BootsnAll Travel Network



Taking to the art of Haggling in the Backwaters

India is a crazy country full of crazy people – they are as someone wise once said ‘a nation of del boys’. Absolutely everything is up for negotiation. It was one thing that I feared most about coming here – negotiating a fair price. I pretty much don’t have a clue what somethings should and shouldn’t cost so rather than get burnt for a few sheckles for the first couple of weeks I didn’t engage in any kind of bartering that wasn’t absolutely essential with regards to my survival.
That has changed though – slowly but surely I started first with the rickshaw lads. Its dead simple to bounce one of these guys against another as they seem to be omnipotent in this place. I think I finally earned my cert in bartering when it came to finding a houseboat.
We got off the bus in a town called Allepy which is approximately 3 hours south of Cochin on the now obligatory public bus. We had to stand on this one so that made it a little more interesting. It was really cramped and very warm, it is a good job that the roads in Kerala are by far and away the best that we have encountered yet – the drivers are still certifiable though.
Allepy is tiny so it was impossible to get lost – it was a sunday 2 days before xmas day so I didn’t hold out too much hope in finding a boat for that day but I reckoned it was worth chancing our arm. Outside the tourist office which was closed, there were one or two shady customers. I asked them about the houseboats and they just pointed to a lad in a rickshaw. We asked him and before we know it we are bombing up the road in his rickshaw holding on for dear life. He drops us outside an ‘office’. Inside were two guys, brothers. The younger guy had better english but it was the older guy that owned the boat so it was with him that we had to break the deal.
After the extremely brief niceties we got down to business. Adapting a new strategy i started ridiculously low. 2000 rupees which was met with immediate derision. 6000 was my target as that is what I had heard some others had paid for it a few weeks previous, prior to the current high season. The he offers it for 6, happy days but there was no way I was going to settle for his first offer. I was sure I could get him to below 5, to and fro we went – each coming up with impromtu economic lectures. Eventually we got him down to 5200 and 2 bottles of beer, food and 2 beds all included. The whole process took almost an hour, by the time i was finished, adoni was lying in the ditch curled up in the foetal position. I wasn’t ecstatic at the price but after talking to other people we had actually managed to get it for half of anything else that I had heard which made it feel like a proper accomplishment.
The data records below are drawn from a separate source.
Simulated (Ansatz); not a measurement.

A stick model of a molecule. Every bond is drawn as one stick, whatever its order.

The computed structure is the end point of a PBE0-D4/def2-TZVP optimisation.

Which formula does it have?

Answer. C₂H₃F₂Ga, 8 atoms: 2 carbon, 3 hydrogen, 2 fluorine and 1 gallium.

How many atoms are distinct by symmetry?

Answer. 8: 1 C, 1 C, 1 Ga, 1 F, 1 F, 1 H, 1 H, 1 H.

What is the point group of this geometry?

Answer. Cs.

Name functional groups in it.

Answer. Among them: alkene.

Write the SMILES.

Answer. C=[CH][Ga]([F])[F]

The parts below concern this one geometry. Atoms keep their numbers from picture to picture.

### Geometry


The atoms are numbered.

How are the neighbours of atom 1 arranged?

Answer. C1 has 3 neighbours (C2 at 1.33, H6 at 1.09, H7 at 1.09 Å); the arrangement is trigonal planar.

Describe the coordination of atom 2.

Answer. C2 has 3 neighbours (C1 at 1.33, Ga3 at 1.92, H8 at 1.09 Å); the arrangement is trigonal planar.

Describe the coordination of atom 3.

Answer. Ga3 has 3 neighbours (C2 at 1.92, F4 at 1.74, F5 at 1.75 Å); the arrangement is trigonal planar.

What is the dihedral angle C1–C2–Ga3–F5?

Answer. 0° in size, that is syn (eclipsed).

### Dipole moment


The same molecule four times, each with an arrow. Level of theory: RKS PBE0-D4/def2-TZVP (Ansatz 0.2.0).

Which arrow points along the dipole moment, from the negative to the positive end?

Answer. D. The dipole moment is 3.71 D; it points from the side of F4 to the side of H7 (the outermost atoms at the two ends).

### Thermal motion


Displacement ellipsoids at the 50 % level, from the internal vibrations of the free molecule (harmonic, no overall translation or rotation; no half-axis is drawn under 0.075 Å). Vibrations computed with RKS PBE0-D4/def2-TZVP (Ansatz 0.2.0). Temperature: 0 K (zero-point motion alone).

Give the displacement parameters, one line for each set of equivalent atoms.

The Backwater experience was something else. It was really beautiful, our food was excellent and we started off in good form with the guys who were working on the boat. They had extremely limited english so communication was an issue, esp when the storm clouds gathered later on when we ran out of beer. The problems really kicked in when they pulled up the boat by the river bank after just 2 hours cruising, I thought it was a bit cheeky and started at the lads about pulling up so early, about what we were promised with regards to 52 kilometers of a trip – we had barely gone 5.2 and most of that was through a big lake so we didn’t see much of the tiny coastline. I must have come across as pretty intimidating, rather than the scheduled 8:30 start the next morning we were to start at 6. Even more bother rose its head when the beer we were promised failed to materialise and that the only beer that could be got was pretty extortionate by indian standards, normal for dublin standards. They did produce this actual ‘jungle juice’ which was derived from coconuts but tasted like puke and pee mixed together, my god it was awful!! Single most shocking thing to have ever passed my lips!!! At this stage we were joined by our neighbours from the boat beside us, australian girls from adelaide. The funny thing was that they were completely envious of our relationship with our crew, their own ones wouldn’t interact with them at all – they joined us in the middle of negotiating the price of 3 bottles of beer and thought it was just pure comedy. From then on we spent a few hours chatting away, aided by the illicit beer and the result of a coconut atrocity before hitting the sack. Mosquitos destroyed me once more!!! BASTARDS!!!!

Next day we got up at 6 and headed off. Relations were still a little sour between the crew and the passengers, we were just about afloat again when we were pulled up again. This time the captain beckoned me off the boat, with stunning grace I jumped off without falling into the river or the rice paddy field the other side of the shore. I followed him along the shore then inland where we met two guys on the way for a swim, I asked these guys where he was taking me and they reassured me that I wasn’t about to be the victim of some scam or shooting so I followed him on. The scene was simple stunning, rice fields as far as I could see, small houses surrounded by sheltering trees interrupted the endless fields now and again. The captain seemed to know everyone, everyone had a wave for him. Eventually we pulled up to a shack, his house. Where he, his wife, his son, his daughter inlaw and 3 grandchildren lived. This house was barely the size of our living room at home and contained 4 bedrooms and a kitchen. In I sat in one of the rooms where tea and biscuits were presented to me. I was in heaven, this is what I wanted to go travelling for. The captain pulled out a load of pictures to show me – he was the local council man and therefore a pillar of the local community. I got to take some pictures of the kids who again were adorable, they were the only ones with english aswell. It was gas!!!
My opinion of the captain changed at that point – from then on in I had to defend him from adoni who understandably couldnt understand why I had changed my tune. The rest of the backwaters trip was excellent, lots of canals, wildlife, village life, islands and lagoons. We had a breakfast of curried dumplings which set us up for the trip down to varkala for xmas by the beach….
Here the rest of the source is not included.